If all you did was list facts and formulas, you could be replaced by the
Internet--to the extent there are facts on the Internet. But students
learn from you not only "what" but "how." They learn
by watching how you do what you do--the nature of your choices, your way
of talking about your topic, even your hesitations. You are inevitably
not only telling them what you know but referring to how you know it.

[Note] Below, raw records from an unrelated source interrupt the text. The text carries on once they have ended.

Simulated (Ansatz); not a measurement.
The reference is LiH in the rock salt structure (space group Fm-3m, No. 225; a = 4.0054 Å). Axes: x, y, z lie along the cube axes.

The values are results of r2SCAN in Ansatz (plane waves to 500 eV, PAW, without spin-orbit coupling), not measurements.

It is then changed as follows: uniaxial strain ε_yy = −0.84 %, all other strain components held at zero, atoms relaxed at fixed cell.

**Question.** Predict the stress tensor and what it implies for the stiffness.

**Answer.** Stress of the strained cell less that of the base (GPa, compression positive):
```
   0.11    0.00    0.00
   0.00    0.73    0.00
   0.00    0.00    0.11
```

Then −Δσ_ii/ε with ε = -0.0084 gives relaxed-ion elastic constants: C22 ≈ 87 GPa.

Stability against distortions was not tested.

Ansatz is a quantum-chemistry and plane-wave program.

When you stand in front of a group of learners, you are not just giving
them information (even though the information you have to give may save
their lives or mine). You are also preparing them for the day when you
will not be there to inform them--when they have to have their own set
of "hows," when they have to do the work of investigation on
their own authority instead of borrowing someone else's. And although,
thank God, the things I teach about are not matters of life and death
for my students, the role of authority in our work is the same. Professors
do not become authorities by reading about other people's research and
then telling students what other persons claim. We are authorities because
we do the research ourselves and we understand the nature of expert claims
from the inside. Your job, if I understand it correctly, is even more
complex, since you are expected to know and practice law enforcement itself
and also to study and to teach the academic fields that can be said to
bear on it. I am not in a position to be a medieval French person and
to talk about medieval life as I live it--although I am also, by definition,
a language teacher and it is not a good idea to try to teach French without
actually spending a lot of time in France.
What
faculty inside the universities and out have to concentrate on is the
training function in which we serve as models. Making ourselves superfluous
is a delicate and paradoxical business. It involves several essential
principles that are present in all advanced teaching situations whether
the people around us are told what we are doing or not. What research
does is make that presence, and those principles, visible and available
to anyone who wants to see. When we teach, we are teaching principles
that go beyond what we are writing on the board or informing students
about. One of the great discoveries made in the science of mind in our
century is the degree to which every statement about the world is also,
simultaneously, inevitably, the expression of a set of principles, or
ideas, that we already have, and that are built into what we say. An influential
myth about teaching claims that it is somehow something separate from
research, somehow separate from the job of thinking and writing about
the things we teach. But we are expected here, and in other places similar
to the University of Virginia, to do both the thinking and the teaching
at once, because doing both at once is true to the way our minds actually
work. When we inform students, then, we are really informing them about
how we ourselves think, openly or not. I have argued endlessly during
my career for being open and not opaque about it, because my experience
has shown me that a teacher who is not paying attention to the principles
beyond the principles is sending a confusing message. The questions we
and the public need to ask--and they are absorbing and exciting questions--are
questions about the quality of the research, not about the necessity for
its presence and not about its usefulness.